See Chassidah’s letter to the court of December 24, 2013, entitled, “Everyone in Germany can choose their own religion and live it out? (Not me!)”
In that remarkable letter, Chassidah tells of her surprise of learning that a “right” existed in Germany: everyone can choose their own religion and live it out. This was in her Ethics class at school. She was surprised because she can’t live out her religion: honor her parents, keep the Sabbath, observe Passover…live a normal life. She can’t live out her religion because her religion seems to be outlawed.
As the following documents tell us, those whose belief in the Bible includes living it out do not, after all, have that right. It seems as though the Ethics course should be rewritten! And the Constitution (Basic Law) too?
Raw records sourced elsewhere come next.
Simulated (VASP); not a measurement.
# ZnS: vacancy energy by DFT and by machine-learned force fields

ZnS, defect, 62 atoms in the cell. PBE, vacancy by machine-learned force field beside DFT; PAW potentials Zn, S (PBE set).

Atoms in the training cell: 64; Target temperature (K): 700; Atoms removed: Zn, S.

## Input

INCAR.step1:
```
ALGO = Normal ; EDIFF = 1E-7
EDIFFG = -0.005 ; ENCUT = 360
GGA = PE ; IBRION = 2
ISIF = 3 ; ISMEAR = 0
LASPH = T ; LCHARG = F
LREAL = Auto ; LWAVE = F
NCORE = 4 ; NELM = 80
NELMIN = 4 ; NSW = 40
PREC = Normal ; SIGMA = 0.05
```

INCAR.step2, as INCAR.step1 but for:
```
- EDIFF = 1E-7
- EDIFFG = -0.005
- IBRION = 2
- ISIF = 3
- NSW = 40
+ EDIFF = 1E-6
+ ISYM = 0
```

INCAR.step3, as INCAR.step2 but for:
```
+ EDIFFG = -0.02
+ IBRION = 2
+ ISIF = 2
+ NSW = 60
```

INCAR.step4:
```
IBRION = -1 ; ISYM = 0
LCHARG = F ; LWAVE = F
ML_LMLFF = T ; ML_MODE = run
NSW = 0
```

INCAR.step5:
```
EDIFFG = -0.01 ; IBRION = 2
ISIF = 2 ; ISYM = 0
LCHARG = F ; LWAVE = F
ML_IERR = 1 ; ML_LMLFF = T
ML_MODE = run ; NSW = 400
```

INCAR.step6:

These are literal extracts from decisions of the district court of Nördlingen as to why the withdrawal of custody from her parents remains in effect (translation below):
Childen’s Lives under Consideration
Even if the Court is not unaware that the children were or are severely impacted and traumatized by the withdrawal and hereby also the human dignity of the child and his parents is concerned,
“[it] must be emphasized that in case of resetting them into their family environment may be massive violation of their human dignity. Thus, the removal of the children is also necessary to protect their human dignity.”
As long as the parents do not explicitly and with evidence desist of these methods of education, which even though surely found in the Bible (at least in the literal sense),
“but no longer are literally implemented, the repeal of the decision at least in the preliminary procedure can not be considered.”
Is there no recognition of the good fruit of our children’s lives, of their way of education?
Can no one see the obvious?
So it has come to this: the Bible is virtually outlawed in Germany.
As an American commander said in Vietnam:
“We had to destroy [the village of] Ben Tre in order to save it.” This is in no way a comment about the difficulties soldiers faced in battle.
This is about a judge, in the privacy of his or her own heart, ruling that the known impact of severe trauma and loss of human dignity by both children and parents inflicted by the court is less of a “danger” than possible trauma at home.
Perhaps if the court took a look at the children and considered the tender things coming out of their hearts, their convictions, and their love for their parents, the scale of justice would tip the other way. Or maybe it wouldn’t…
Sometimes it seems it is necessary to destroy families in order to save them.”
Read Helez’ letter, “The Jugendamt destroys happy families.”
Read about the Markeli family.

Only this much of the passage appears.